This project was framed around Bell and Reiss’s theories of translation and the general communication model. Community interpreting and interpreting studies complimented these theories because all of them focus on the intricacies of interpreting messages and the implications for meaning making, especially in the case of oral accounts. The research design was a case study and its unit of analysis was a company called Zeenab, Remy, Gerald, and Buba (ZRGB) Interpretation, Translation and Social Services, which has for years been the main provider of interpretation services to the department of home affairs in Cape Town.
Since this project was a case study, it adopted a qualitative approach and used qualitative methods such as interviews, observations, focus group discussions and document analysis to collect data from respondents. These methods were suitable for this project because they provided unrestricted space for Congolese refugees and home affairs officials to express their views about the interpretation services and the implications thereof. All interviews took place in Cape Town between June and July 2016. The duration of interviews ranged from 25-65 minutes and the total number of respondents was 18.

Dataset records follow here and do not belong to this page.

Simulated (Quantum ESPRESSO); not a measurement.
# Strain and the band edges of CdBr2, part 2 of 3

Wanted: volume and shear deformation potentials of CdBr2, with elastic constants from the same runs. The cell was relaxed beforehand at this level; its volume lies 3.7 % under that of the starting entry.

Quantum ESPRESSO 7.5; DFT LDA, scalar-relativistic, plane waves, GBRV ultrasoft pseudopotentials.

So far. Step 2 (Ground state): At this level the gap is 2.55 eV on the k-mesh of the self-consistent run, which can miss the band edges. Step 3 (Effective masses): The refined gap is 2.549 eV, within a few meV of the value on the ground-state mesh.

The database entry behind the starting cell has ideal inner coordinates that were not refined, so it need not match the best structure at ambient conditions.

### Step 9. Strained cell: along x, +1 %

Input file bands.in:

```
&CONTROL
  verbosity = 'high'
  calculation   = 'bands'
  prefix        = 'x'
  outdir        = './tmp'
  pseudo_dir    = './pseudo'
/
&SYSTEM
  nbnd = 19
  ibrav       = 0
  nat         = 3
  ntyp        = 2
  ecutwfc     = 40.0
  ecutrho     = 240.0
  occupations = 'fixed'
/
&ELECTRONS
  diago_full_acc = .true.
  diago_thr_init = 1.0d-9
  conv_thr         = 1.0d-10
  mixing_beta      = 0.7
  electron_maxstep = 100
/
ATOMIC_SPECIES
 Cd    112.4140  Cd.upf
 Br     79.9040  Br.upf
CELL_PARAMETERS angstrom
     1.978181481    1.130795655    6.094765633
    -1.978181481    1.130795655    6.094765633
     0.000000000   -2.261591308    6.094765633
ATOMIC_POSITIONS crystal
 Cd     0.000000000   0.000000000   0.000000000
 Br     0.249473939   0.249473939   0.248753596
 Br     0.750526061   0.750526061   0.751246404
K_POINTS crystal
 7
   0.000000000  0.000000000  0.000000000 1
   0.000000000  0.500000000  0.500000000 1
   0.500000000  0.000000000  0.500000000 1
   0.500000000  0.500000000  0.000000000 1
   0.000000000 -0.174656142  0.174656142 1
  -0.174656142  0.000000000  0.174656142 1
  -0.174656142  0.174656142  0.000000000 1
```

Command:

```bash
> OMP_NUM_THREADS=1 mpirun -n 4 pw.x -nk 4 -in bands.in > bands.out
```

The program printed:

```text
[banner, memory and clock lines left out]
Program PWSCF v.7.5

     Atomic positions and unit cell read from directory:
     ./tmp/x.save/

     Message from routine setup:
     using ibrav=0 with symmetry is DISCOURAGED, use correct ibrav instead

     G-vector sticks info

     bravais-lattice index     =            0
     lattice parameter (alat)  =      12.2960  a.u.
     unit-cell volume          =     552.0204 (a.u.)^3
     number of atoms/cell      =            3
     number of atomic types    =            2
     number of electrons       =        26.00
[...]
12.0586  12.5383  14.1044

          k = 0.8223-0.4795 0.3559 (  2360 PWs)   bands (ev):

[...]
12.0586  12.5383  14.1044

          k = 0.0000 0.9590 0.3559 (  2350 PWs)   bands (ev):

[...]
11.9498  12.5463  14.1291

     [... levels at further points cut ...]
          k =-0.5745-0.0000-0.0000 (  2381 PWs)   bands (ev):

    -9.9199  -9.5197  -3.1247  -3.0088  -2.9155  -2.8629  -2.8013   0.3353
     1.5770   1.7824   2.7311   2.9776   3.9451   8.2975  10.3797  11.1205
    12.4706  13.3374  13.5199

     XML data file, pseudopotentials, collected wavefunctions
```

The researcher used a thematic analysis approach to organise, analyse and interpret the data collected from participants. This process involved coding, defining and naming and penetrating themes, searching for multiple meanings embedded in the data. After interpreting the data, this research revealed firstly that the main challenge of Congolese asylum seekers was to communicate their experiences consistently and accurately in English language. Secondly, asylum seekers blamed the rejection of their applications for asylum on the poor quality of interpretation services provided by ZRGB. Thirdly, asylum seekers had different impressions of the role of interpreters in the refugee determination process. In terms of scholarly contributions, this study hopes to shed light on the communication challenges that francophone asylum seekers and refugees face during the application and interviewing process. In addition, it can contribute to the existing body of knowledge on the politics of asylum and the acquisition of refugee identity in post-apartheid South Africa.